It happened to me in September. It was Plant Day again, and I finally decided to go up to somebody and ask what class the plant he was carrying around was for. He said ecology. I had already taken both science classes I needed for my degree, and I was not exactly keen on taking one as an elective, especially since I’m double-majoring, so yeah, I kind of can’t waste my credits. I decided then and there to get my own plant.

A few days later, I walked out of the local Wal-Mart with my plant, which I had placed into a pot that was a little wider than the plastic one he came in (the pot is more for decoration.)  I named it Norman. I would have bought a pack of seeds, but autumn was approaching and I didn’t want to kill anything. Plus this is one adorable plant. I sat him outside in the warm air, and marveled at the realm of botanical responsibility I had entered.

Me and Norm in his winter clothes during Christmas break

Norman’s growth was pretty, well, nonexistent for a few months. I didn’t think he would get any bigger at all, actually. After the semester ended, I brought Norman home to Macon with me for Christmas break. It worked out really well because Norman fits in my car’s cup holder perfectly. We drove towards home and the holidays excitedly.
I figured he’d die of loneliness at my dad’s house, so I took him to my mom’s. She was really excited to meet him – she was one of the first people I told about him, actually. My mother took excellent care of Norman. It was during one of my last days on break that she pointed out how well he was doing at her house – Norman had grown an extra leaf. My mom wanted to keep Norman, because he was obviously happier in Macon with her than he was in Athens with me. But no, I was selfish. I brought him back to Athens, where he resumed his old life: stable, yet complacent.
Little did I know that my decision to bring Norman back to school with me would almost kill him.
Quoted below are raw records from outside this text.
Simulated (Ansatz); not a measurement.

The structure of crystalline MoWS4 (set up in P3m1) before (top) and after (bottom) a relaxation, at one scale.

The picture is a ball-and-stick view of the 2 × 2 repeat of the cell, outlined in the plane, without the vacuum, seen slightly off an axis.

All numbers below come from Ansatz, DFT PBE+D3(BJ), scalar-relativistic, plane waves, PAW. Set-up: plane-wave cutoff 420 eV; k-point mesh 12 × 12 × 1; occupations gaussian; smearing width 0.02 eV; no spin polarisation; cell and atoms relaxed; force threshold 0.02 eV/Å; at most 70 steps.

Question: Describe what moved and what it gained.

Two months later, spring break arrived. I decided to leave Norman in Athens for the duration of my absence. He really doesn’t require that much water, and I assumed my roommate would water him if he got too dry.
He didn’t.
When I returned to Athens, Norman’s soil was dry and flaky. It even looked like some had disappeared – I have no logical explanation on how that happened. My other ideas don’t make that much sense.
The first thing I did when I saw Norman in such a frail condition was stick him under the faucet. There wasn’t enough dirt in his pot to support his drooping stalks, so I went outside and put some soil from a dead plant’s pot and put it in his. Norman needed support: his stalks were hanging over, and some of his leaves fell off when i touched them. That terrified me.

For days I paid a ridiculous amount of attention to my plant. I gave him too much water at first – so much that the top layer of his soil looked like it was covered in either mold or rhizomes, I’m still not sure. Then I decided to make sure he got as much sunlight as he could so the excess water would get dried up. That worked a little.
Then I decided that maybe by having a companion, Norman could return to his health. I bought a pink hydrangea and named it Happy, and sat her next to Norman on the table on my porch. Happy was different from Norman – she required lots of water and actually produces flowers. Despite their differences, Norman and Happy have a beautiful friendship. They always sit next to one another and I water them at the same time. I think Happy’s presence actually improved Norman’s health, because he has started growing again. Now my baby Norman has six new leaves and a wonderful pink friend. And best of all, I didn’t kill my plant.